Attorney Robert G. Stahl Represents Dias Kadyrbayev, Exchange College Student From Kazakhstan Charged With Obstruction in the Boston Marathon Aftermath Interviewed by RTVI, Russian TV
Attorney Robert G. Stahl, of the Stahl Criminal Defense Lawyers in New York and New Jersey, was interviewed by the Russian-language network RTVI in April 2014.
Stahl is the criminal defense attorney who is defending Dias Kadyrbayev, the exchange college student from Kazakhstan charged with obstruction in connection with the Boston Marathon aftermath. His trial is scheduled to begin September 8th in Boston Federal Court.
The half-hour RTVI program was broadcast by cable providers across the United States who serve Russian-speaking viewers as well as overseas cable providers.
As an Assistant U.S. Attorney in the 1990's, Stahl had prosecuted the largest fuel excise tax case in U.S. history in its time. That case involved Russian nationals and emigrants to the U.S. Now in private practice, Stahl has travel ed to Russia, Singapore and the Middle East to represent clients in both civil and criminal matters. Now, in private practice since 1997, Stahl has devoted his practice to defending complex criminal and civil cases.

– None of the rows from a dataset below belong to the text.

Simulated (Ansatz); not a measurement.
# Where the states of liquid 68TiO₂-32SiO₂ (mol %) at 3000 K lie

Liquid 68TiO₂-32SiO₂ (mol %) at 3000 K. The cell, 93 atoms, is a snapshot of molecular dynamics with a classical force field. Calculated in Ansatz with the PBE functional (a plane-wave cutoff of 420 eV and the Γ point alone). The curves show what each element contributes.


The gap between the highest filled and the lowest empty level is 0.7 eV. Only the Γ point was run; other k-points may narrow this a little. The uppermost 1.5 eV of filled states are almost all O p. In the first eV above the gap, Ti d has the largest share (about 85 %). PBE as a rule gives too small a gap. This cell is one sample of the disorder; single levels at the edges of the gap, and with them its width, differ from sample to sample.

Among the questions posed to Attorney Stahl by host Marina Levinson on RTVI were:
You are a New York and New Jersey criminal defense attorney for clients whose cases are being investigated or prosecuted by federal and state authorities. Neither Russian nor Kazakh are your second language. Yet you represent a college student from Kazakhstan charged with a crime that occurred days after one of the biggest U.S. criminal cases of the past decade, the Boston Marathon bombing. How did that happen? Have you represented other Russians or Kazakhs in criminal or civil cases?
How does the U.S. criminal justice system, which is more precedent-based, differ from Russia's system ? Will the fact that your client came from Kazakhstan, which was part of the old Soviet Union, have any bearing in his case and his trial?
How important is it for an attorney in the U.S. to first have served as a federal prosecutor before he or she switches to the defense in federal or state cases?
Your client was a friend of the Tsarnaev brothers, did he have any hint that either Dzohar or Tamerlin were jihadists during the time he knew them?
What does Dias think of the U.S. now that he sits in a cell and after more than a year will finally face trial?
You were quoted by the media as saying that Dias, as a young foreign exchange student, was ignorant of the rights he could have asserted when first contacted by U.S. authorities.
If Dias had retained your law firm immediately and called you, would things be different now in his case?
Do you only represent criminal clients or does your firm also represent foreign nationals in complex business matters.
What advice can you give families whose sons or daughters will be foreign exchange students in the United States, in order for them to avoid being caught up in criminal cases?